Then comes the recurring heartbreak each morning, a brutal reminder as you say out loud, “No, this isn't a dream.”
Grief swallows your reality whole, again and again. I'm sure it can be categorized and then organized into one or several of the stages, but it felt, and still feels, utterly unorganizable, refusing to fit any neat box.
They say grief changes you, but you don't truly understand that until it's your own heart shattered. Only then did I grasp why, for some, that change can be negative. Why do some turn to unhealthy coping mechanisms? Why do people become heartless or cruel, mirroring the cruelty the world has shown them?
For me, anger became my constant companion. I was furious he was gone, that I couldn't call him anymore, livid I wouldn’t hear his laugh again, enraged by the life experiences he would miss. How could the world do this? He hadn't done anything to deserve it, and neither had we. I'd like to say that anger softened over time, but truthfully, my other emotions just grew bigger around it, enveloping it.
These raw, deep emotions were a revelation, not only to the stark reality of mortality but to the shocking number of others around me who had experienced similar losses. It deepened my compassion and gratitude for life itself, and for those around me, known and unknown. It ignited a fierce fire within me, a burning desire to ensure my kind, sweet, strong, and loving dad would be remembered.

He touched so many lives in our community through his coaching of youth softball as my sister and I were growing up. Even though I no longer live where we grew up, I want to make a difference in my community; I want people to know his name. My dad deserves that, at the very least, for his profound impact on this world and on us.
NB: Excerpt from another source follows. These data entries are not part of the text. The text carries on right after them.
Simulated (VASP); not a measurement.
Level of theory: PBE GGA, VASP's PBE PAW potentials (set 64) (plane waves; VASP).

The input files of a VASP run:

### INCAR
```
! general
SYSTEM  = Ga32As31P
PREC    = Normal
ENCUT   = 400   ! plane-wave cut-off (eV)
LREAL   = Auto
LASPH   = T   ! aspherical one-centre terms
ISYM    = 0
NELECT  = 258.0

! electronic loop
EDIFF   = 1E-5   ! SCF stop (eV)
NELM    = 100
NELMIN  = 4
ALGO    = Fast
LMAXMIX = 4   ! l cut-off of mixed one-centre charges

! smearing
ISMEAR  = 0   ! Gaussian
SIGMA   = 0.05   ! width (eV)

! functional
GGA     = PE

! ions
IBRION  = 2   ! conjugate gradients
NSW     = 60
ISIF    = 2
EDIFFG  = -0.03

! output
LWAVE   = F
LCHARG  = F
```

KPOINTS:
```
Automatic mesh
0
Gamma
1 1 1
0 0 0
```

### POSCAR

I heard of Wind Phones, or Telephones of the Wind, before my dad's passing, but they came back to me years later with a sudden urgency. The idea, conceived by Itaru Sasaki, is simple: a disconnected phone that you can pick up, speak to your loved one,
and let the wind carry your words to them. I learned there were none near me, which fueled my drive to create change in my area. Surely, I couldn't be the only one in this town grieving someone.
This led me to a volunteer board actively developing an 80-acre park nearby. They listened to my story with open hearts and embraced the idea of placing a Wind Phone in their park in my dad's memory. This moment opened doors for another park, a grief support organization, and even a local commission on aging, all of which wanted to set up their own Wind Phones to improve accessibility. Watching this project bloom and grow into something far bigger than I ever imagined only fed that fire more.
Several months later, hiking with my younger sister in northern Michigan, showing her the breathtaking views that made me fall in love with this amazing state, we stumbled upon Wesley's Charm at Miners Falls. Miners Falls had completely slipped my mind, but we decided on a last-minute detour on our way to Miners Castle, and there it was. Touched by the message and excited to place Wesley’s charm in a new location, we continued our journey. As we drove to our next stop, my sister realized Wesley’s angel date: December 18, 2022. Exactly one year after our dad.
We had a brief discussion about whether it was a sign from Dad, and I decided to share our story via email about Wesley’s charm. This led to a very kind offer from Mr. Hogan Hilling, Wesley’s dad: 10 charms for our dad, Jeffrey, and an invitation to write this essay. Another moment where sharing our story became bigger than we intended, feeding that fire once more. Another sign that grief connects us is that kindness, compassion, gratitude, and love do as well.

Through my grief and healing, I want to spread those very things that connect us all in this cruel world. I hope that by reading this, it may bring you, the reader, some sort of peace, comfort, or whatever you may seek.
For even though this world is cruel, I will remain as soft and kind as my dad’s eyes when he smiled.